06.01 Financial Statement Ratios and Performance Metrics Flashcards
What are FS ratios and performance metrics sued for?
FS ratios and performance metrics are used to evaluate companies on a host of factors including profitability, liquidity, and solvency. Management can use these results to determine the company’s strategy going forward. The ratios are also used by investors and lenders in assessing the company’s health.
What is the purpose of profitability ratios?
To assess a company’s ability to generate profit from its sales, operations, assets, or equity.
What is the purpose of liquidity ratios?
To asses a company’s ability to pay off short-term liabilities.
What is the purpose of solvency ratios?
To assess a company’s ability to pay off long-term liabilities.
What do companies use performance metrics to analyze?
Companies use performance metrics to analyze the company’s abilities, efficiency, operations, growth, and more. Performance metrics include items expressed as ratios (e.g. price-to-earnings ratio) and items that are not expressed as ratios (e.g. EBITDA).
What are examples of profitability ratios?
Profit margin, Return on sales, Gross profit margin, Return on assets, Return on equity.

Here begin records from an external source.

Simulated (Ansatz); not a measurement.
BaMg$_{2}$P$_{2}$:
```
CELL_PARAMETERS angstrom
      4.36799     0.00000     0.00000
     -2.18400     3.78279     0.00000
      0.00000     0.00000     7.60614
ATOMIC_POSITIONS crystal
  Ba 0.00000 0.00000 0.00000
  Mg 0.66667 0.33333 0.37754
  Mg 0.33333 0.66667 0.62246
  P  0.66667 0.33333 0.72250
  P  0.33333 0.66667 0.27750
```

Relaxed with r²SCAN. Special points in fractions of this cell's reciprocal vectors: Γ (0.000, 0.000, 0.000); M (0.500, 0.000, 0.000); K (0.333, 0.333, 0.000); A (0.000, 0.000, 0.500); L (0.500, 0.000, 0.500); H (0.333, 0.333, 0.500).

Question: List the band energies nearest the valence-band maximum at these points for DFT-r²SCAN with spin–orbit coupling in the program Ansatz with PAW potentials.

What does profit margin measure?
Profit margin measures how much profit a company makes for every dollar of revenue generated.
The formula is “net income” divided by “net sales”
What does return on sales measure?
Return on sales is similar to profit margin. However, in the numerator, rather than net income, the ratios uses earnings before interest and taxes (EBIT). As such, return on sales is generally higher than profit margin because the numerator doesn’t include the additional expenses of interest and taxes.
The formula is “EBIT” divided by “net sales”
What does gross profit margin measure?
Gross profit margin uses gross profit in the numerator, and is generally higher than both profit margin and return on sales because COGS is the only expense in the numerator.
The formula is “gross profit” divided by “net sales”
What does return on assets measure?
Return on assets measures how effectively the company is generating profit with its assets.
The formula is “net income” divided by “average total assets”
What does return on equity measure?
Return on equity measures how effectively the company is generating profit with its equity.
The formula is “net income” divided by “average total equity”
What are examples of liquidity ratios?
Current ratio, Quick ratio
What does the current ratio measure?
The current ratio measures a firm’s ability to meet its short-term obligations. A current ratio greater than 1.0 generally indicates that a company is able to do so.
The formula is “current assets” divided by “current liabilities”
What does the quick ratio measure?
The quick ratio is similar to the current ratio, but it excludes current assets that are difficult to convert into cash (such as inventory and prepaid expenses). Instead, only cash, cash equivalents, marketable securities, and net A/R are included in the numerator.
The formula is “(cash + cash equivalents + marketable securities + net A/R)” divided by “current liabilities”
What does the accounts receivable turnover ratio measure?
The A/R turnover ratio is a measure of how well a company is managing the credit it extends to its customers. A higher A/R turnover generally indicates that it takes less time to collect cash from customers.
Dividing 365 by this turnover ratio results in days sales in receivables.